Italian Open 2014: Maria Sharapova's Clay Vulnerability Resurfaces Before French

Lindsay Gibbs@linzsports Featured ColumnistMay 15, 2014

Russia's Maria Sharapova reacts after losing a point during her match against Serbia's Ana Ivanovic at the Italian open tennis tournament in Rome, Thursday, May 15, 2014. (AP Photo/Gregorio Borgia)
Gregorio Borgia/Associated Press

Maria Sharapova has looked invincible on clay this year. However, after her surprise loss to Ana Ivanovic in the third round of the Italian Open in Rome, the rest of the WTA now has a blueprint on how to take down the four-time major champion on the dirt. 

Prior to Rome, the 2012 French Open winner was undefeated on clay in 2014. Sharapova had won clay-court titles in Stuttgart and Madrid, taking out four players in the Top Five and three French Open champions along the way. 

But on Thursday, Sharapova finally had an off day on the dirt. Ivanovic, currently having her best season in five years, won convincingly in straight sets, 6-1, 6-4. For the first time in a while, nothing went right for the creator of Sugarpova.

It's important to note that the Serb, now ranked No. 13, played a nearly perfect match. The former No. 1 took the ball early, assertively hit winners from all over the court and smartly attacked Sharapova's second serve. Ivanovic, who won the French Open in 2008 but has been in a slump since, did a great job of keeping Sharapova off balance.

Speaking with reporters afterwards, Sharapova, whose ranking has dropped to No. 7 after she missed the end of last season with a shoulder injury, conceded that Ivanovic was simply the better player on this day. 

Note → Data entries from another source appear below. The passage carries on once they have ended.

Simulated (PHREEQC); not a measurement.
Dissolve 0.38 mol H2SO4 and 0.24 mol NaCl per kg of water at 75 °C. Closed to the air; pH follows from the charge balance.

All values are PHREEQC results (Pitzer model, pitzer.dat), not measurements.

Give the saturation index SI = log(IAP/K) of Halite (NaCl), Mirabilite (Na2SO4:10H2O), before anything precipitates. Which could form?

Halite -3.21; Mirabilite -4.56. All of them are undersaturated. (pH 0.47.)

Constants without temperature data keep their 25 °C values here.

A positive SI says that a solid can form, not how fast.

My energy level today maybe was not the best, but Ana played a really great match, she came out with winners from all over the court and she was the better player, that’s it. She was more aggressive than me, she wasn’t making a lot of mistakes. I felt that when I had a good shot I didn’t do much on the next one. I had opportunities but I didn’t follow through, and hesitated a little bit.

This match certainly didn't follow the script that both players have written recently. In the past few years, Ivanovic has been an expert at collapsing in matches against a wide variety of opponents, and Sharapova's reputation has been built on her ability to come back from tight situations. Both of these truths were on display the last time these two met, in the Stuttgart final last month. There, Ivanovic was up a set and a break before Sharapova rallied to take 11 of the last 12 games and claim the title, and the Porsche that came with it.

Daniel Maurer/Associated Press

But on this day, there was no wavering from the Serb and no digging deep for Sharapova. Ivanovic looked like the 20-year-old who made three Slam finals and climbed to the top of the rankings in 2008, while Sharapova looked like a shell of the "Claypova" tennis fans have come to know over the last few years. 

However, Courtney Nguyen of Sports Illustrated's Beyond the Baseline blog believes that the extra rest that Sharapova will get after this loss could be good for her.

The upset may be a blessing in disguise for Sharapova, who will now have time to rest both physically and mentally before the French Open, where she was a finalist last year. Her plan now is to shrug off the loss and head to Paris.

'It doesn’t take anything away from the last two weeks and the way that I’ve played. So I’m quite excited about the weeks coming up at the Grand Slams,' [Sharapova said.]

The French Open used to be one of the worst Slams for Sharapova, but it has turned into one of her best thanks to her impressive clay-court development. Over the last three years, Sharapova is 47-3 with six titles on clay. She's made the finals of Roland Garros the past two years and is certainly one of the favorites to get back there this year.

Before her loss to Ivanovic on Thursday, Sharapova was 47-0 against players not named Serena on the dirt over the last three years.

But on Thursday, Ivanovic helped out the non-Serenas on the WTA tour by exposing the Russian's weaknesses. Sharapova's serves are still impacted from her shoulder injury and are a present for powerful returners. And, while she has come a long way from her "cow on ice" days, Sharapova's movement on clay is still not the best.

Sharapova didn't seem too concerned after her loss, though. Going forward, she is focused on preparing for Roland Garros with her team, including coach Sven Groeneveld. "I am going to try to recover the next two or three days, settle down in Paris and get my body ready for a week of training," she told reporters. "I’ll have a week of training and I think it’ll be very important."

So, while surprising and a bit revealing, this loss isn't a huge blemish on Sharapova's record heading into the second major of the year. If anything, it's a wake-up call. The rest of the field might have a better sense of what the Russian's weaknesses are, but exploiting them is much easier said than done.